We probably want more details in the logs here. We haven't tested a similar scenario in the 4.15.0 code, but the handling that prints these lines is new as of commit r40504 for this bug.

A brief review of that commit indicates that the old code printed more details such as tracebacks for these types of exceptions.
Comment 73 Pierre Ossman cendio 2023-11-13 16:59:02 CET
> SHOULD:
>
> * The XML-RPC code is converted to asyncio models and abstractions (e.g. protocols)

One new asyncio feature is the ability to cancel background processes. We've rigged up the new code so that dropped XML-RPC connections will try to cancel the running method handler.

However, it's too much work to add this support to all the different handlers at this time. So we filter out the cancel signal and always let the handlers run to completion. If the connection has been dropped, then we simply throw away the result.

This is identical to the previous asyncore behaviour, so we are not worse off than before.

Added bug 8255 for improving this situation.
Comment 74 Pierre Ossman cendio 2023-11-14 09:29:52 CET
(In reply to Samuel Mannehed from comment #71)
> 
> We probably want more details in the logs here. We haven't tested a similar
> scenario in the 4.15.0 code, but the handling that prints these lines is new
> as of commit r40504 for this bug.
> 
> A brief review of that commit indicates that the old code printed more
> details such as tracebacks for these types of exceptions.
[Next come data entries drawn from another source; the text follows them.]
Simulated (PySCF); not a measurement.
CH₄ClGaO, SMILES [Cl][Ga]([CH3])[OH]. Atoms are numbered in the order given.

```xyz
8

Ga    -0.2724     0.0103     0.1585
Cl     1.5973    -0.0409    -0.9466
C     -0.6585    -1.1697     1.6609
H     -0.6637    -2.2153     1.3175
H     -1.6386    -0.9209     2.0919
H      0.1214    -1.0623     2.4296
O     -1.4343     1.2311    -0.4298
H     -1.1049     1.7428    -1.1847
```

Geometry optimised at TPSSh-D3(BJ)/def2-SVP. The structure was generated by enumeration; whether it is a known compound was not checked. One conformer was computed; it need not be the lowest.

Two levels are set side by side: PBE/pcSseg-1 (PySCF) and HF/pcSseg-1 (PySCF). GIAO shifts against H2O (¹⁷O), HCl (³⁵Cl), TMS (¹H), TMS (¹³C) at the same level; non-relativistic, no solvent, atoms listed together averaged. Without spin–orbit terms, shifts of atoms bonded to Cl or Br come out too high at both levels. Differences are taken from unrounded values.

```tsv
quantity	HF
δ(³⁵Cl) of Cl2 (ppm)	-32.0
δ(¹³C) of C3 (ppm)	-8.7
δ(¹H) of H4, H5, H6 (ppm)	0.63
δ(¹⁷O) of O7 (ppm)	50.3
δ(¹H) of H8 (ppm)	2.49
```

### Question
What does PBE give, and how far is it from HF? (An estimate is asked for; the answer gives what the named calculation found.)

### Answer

I'm not sure if it's worth the complexity.

The old code caught exceptions from both the core XML-RPC code and the individual method handlers in the same place. The new code separates the two, so we don't have to treat them the same. This allows us to not have to have an extra catch-all exception handler in the XML-RPC code. The downside is that it gets messy if we want to treat different exceptions from the core XML-RPC code in different ways.

We have these cases:

                      Old                 New
===========================================================
XML-RPC I/O Error     Logged, one line    Logged, one line
XML-RPC XML error     Logged, one line    Logged, one line
XML-RPC other error   Logged, traceback   Logged, one line  <=== New bad
Handler I/O Error     Logged, one line    Logged, traceback <=== Old bad
Handler other error   Logged, traceback   Logged, traceback
===========================================================

If we want to get back more of the old behaviour, we would need to check which exception we got back from each XML-RPC call. That would either mean duplication to every place we call stuff, or adding another layer of abstraction, so we can centralise things.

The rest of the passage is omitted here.